Star Wars: The Old Republic: The Illum Problem

IGN has penned an article to explain the problems with one of Star Wars: The Old Republic’s PvP-focused locations, Illum, and recap the way BioWare iterated in their attempt to solve them. All in all, the writer doesn’t seem impressed by what the developers have done:

Now Ilum stands in PvP limbo. Camping hasn’t exactly vanished, it’s just shifted to immediately outside a faction’s base. Rather than an overwhelming bombardment of Force powers and missiles over the spawn point, there’s an almost-constant, uneasy standoff just on the border of the instant-kill line. It’s an improvement, certainly, but it’s still not fun. Ilum as it stands currently discourages aggression, because pushing the enemy into their base means you will get fewer kills. So instead of an all-out war, players tend to wait in specific locations, kill each other until one side has been pushed back a certain distance, then stop the advancement and let them regroup. It’s functionally not so different from Ilum’s original iteration.

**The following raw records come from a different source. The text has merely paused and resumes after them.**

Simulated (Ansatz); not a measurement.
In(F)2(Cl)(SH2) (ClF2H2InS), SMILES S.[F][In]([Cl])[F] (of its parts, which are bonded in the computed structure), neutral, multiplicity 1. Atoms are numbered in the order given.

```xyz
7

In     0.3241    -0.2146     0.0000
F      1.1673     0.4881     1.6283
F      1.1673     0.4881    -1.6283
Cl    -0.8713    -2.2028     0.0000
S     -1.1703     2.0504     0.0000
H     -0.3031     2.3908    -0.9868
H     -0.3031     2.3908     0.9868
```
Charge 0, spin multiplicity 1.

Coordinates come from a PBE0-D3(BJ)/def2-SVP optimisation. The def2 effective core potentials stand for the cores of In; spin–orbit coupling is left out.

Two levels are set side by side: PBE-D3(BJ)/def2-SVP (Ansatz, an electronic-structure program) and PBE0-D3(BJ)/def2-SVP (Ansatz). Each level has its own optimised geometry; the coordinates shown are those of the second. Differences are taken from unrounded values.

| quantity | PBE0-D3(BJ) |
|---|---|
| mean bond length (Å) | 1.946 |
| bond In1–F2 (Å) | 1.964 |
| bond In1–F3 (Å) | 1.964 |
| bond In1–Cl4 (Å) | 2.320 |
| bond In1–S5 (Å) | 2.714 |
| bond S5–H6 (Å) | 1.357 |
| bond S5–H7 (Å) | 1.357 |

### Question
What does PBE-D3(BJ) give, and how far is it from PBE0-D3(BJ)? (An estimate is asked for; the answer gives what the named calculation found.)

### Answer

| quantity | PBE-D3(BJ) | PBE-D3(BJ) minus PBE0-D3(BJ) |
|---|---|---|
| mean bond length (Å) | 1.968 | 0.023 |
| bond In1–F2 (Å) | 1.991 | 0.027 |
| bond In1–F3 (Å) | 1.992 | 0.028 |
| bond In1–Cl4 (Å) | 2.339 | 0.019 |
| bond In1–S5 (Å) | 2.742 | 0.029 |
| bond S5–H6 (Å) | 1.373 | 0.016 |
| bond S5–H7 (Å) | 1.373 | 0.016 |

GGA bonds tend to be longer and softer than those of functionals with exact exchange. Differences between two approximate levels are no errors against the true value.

But BioWare seems to be pretty happy with it anyway. “We’ve closely monitored Valor gains in Ilum post patch 1.1a.” Amatangelo says. “The average player [Valor gained per second] is very close between factions and between time spent in content (Warzones vs Ilum).” The reason they don’t mind is because their intention doesn’t match up with what players want or expect. According to Amatangelo, “Ilum was never meant to be more than a raw open world PvP ‘lake’ with some bonus objectives.”

Which brings us back to the reward system. Every Tuesday, players get access to their refreshed weekly PvP quests in addition to a new quest every day. There are weekly and daily quests for both the Ilum PvP zone, and the Warzones, and they both give identical rewards. If Ilum is just a supplemental zone meant to fill a small PvP niche, it shouldn’t be rewarded as evenly as highly-structured, much more dynamic PvP Warzones. But the rewards are so powerful that you need to participate to stay competitive. A full set of the current lowest tier of level 50 PvP gear makes you deal approximately 10% more damage to players, and take approximately 10% less damage from players, compared to those without a PvP set. It’s incredibly difficult for players who have just hit the level cap to be effective in PvP as a result, though there is an introductory level 50 PvP set on the way which should hopefully close the gap.